By:
August 30, 2023

Something I found interesting as I watched the local TV coverage of Hurricane Idalia from my living room in St. Petersburg, Florida, on Tuesday: There was a live report from a journalist for the local ABC affiliate standing on a beach near St. Pete. Despite a mandatory evacuation in that area — because of the warnings of storm surge — several people were seen walking in the sand.

Surely some viewers might have been wondering: If it’s dangerous for residents and tourists to be on the beach, why are reporters on the beach?

Perhaps anticipating what viewers might have been thinking, ABC Action News meteorologist Shay Ryan made a smart and timely point on the air. She said, “One of the things to keep in mind is that we have our reporters stationed strategically, and we put a lot of thought and care into where they are positioned and how they are positioned and (we) time out accordingly to how the conditions are going to change. So that is part of what we’re doing and why we ask you to (evacuate and seek shelter); so we can show you the pictures as safely as possible. It’s not always safe, even with all the precautions we take. So, again, we are going show you lots of live pictures and as we continue through this storm, it is best to stay indoors, to hunker down, hang out with the family and we’ll all get through this.”

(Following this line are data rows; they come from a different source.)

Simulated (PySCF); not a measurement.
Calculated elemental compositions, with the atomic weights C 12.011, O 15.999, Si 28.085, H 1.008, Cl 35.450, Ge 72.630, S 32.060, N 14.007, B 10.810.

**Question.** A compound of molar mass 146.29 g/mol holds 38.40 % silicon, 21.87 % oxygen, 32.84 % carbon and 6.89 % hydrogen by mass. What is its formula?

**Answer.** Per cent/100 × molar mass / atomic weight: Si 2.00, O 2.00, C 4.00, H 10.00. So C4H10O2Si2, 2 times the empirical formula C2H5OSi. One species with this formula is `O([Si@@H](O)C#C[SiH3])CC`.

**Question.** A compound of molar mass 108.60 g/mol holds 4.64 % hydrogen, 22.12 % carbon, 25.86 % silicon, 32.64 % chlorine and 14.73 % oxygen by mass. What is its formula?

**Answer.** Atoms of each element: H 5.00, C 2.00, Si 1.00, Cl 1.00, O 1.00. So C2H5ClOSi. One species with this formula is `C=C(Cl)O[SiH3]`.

This narrative comes up every time there is a major weather event, especially hurricanes. You see people like The Weather Channel’s Jim Cantore or one of your local reporters standing in thigh-deep water or shouldering against sideways rain, while trees bend and stop signs rattle behind them.

Two years ago today, I wrote about this very topic in the aftermath of Hurricane Ida, a Category 4 hurricane that slammed into Louisiana. At the time, I asked my longtime Poynter colleague Al Tompkins about such reporting. Tompkins is razor sharp when it comes to broadcast journalism. He has been a reporter, photojournalist, news producer and news director, and taught multimedia storytelling for Poynter.

He told me at the time that he never condoned reporters standing in the middle of dangerous waves. But, there was a benefit to being in the storm.

“There is some value to the viewer to be able to see the intensity of a storm,” Tompkins told me after Hurricane Ida in 2021. “It can serve as a proxy for viewers who might have evacuated and want an eyewitness account of what they left behind. If you were locked in a shelter, you would be anxious to know what was happening outside.”

Tompkins also brought up another important point: If the world can see how bad the storm is, help is more likely to follow.

He told me back then, “God bless the journalists who are away from their families, who are walking around for days in wet socks while snarky bystanders shout ‘fake news’ at them. Let me tell you that live coverage saves lives. The communities that are suffering most desperately need journalists to document their needs. Help follows coverage. And I can say for sure that when Jim Cantore is on the air documenting the devastation in your town, emergency crews and federal aid will get there faster than if you suffer and nobody notices.”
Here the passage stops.